Since this attenuation and the propagation speed are both known, it is possible to compensate for the unavoidable loss by “ramping up” the AFE gain versus time, effectively cancelling the attenuation versus distance effect. The result is that the system signal-to-noise ratio (SNR) is maximized regardless of the sensing distance, and the system can handle a wider dynamic range of received signals.

To further explore the use of these transducers, Texas Instruments offers the PGA460PSM-EVM evaluation module, which works with PUI Audio’s UTR-1440K-TT-R 40 kHz ultrasonic transceiver (Figure 8).

Figure 8: The PGA460PSM-EVM evaluation module is based on the PGA460 and simplifies the exploration of ultrasonic system operation using the PUI Audio UTR-1440K-TT-R 40 kHz ultrasonic transceiver. (Image source: Texas Instruments)

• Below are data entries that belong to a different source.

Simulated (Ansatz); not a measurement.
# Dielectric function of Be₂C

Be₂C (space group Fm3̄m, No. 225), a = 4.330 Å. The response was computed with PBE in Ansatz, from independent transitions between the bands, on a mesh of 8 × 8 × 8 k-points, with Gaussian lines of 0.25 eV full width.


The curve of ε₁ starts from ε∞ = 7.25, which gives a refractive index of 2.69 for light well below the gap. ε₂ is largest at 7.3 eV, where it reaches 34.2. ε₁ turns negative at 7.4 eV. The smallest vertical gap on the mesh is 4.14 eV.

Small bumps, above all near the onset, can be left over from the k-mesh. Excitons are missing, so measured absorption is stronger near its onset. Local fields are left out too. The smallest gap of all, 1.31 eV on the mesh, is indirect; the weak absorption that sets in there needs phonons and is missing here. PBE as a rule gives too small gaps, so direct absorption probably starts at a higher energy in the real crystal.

This module requires only a few external components plus a power supply for operation (Figure 9). It is controlled by commands received from a PC-based graphical user interface (GUI), to which it returns data for display and further analysis. In addition to basic functionality and setting of operational parameters, it allows users to display the ultrasonic echo profile and measurement results.

Figure 9: The PGA460PSM-EVM evaluation module connects to a PC with a GUI that allows users to operate and control the transducer and see critical waveforms, among other functions. (Image source: Texas Instruments)

Conclusion

Piezoelectric ultrasonic transducers provide a convenient and effective way to sense nearby objects and even measure their distance. They are reliable, easy to apply, and help designers avoid RF spectrum or EMI/RFI regulatory issues. They can also be used for non-contact measurement of fluid flow rates. Interface ICs for both their transmit and receive functions, supported by an evaluation kit, simplify their integration into a system while providing flexibility in the setting of their operating parameters.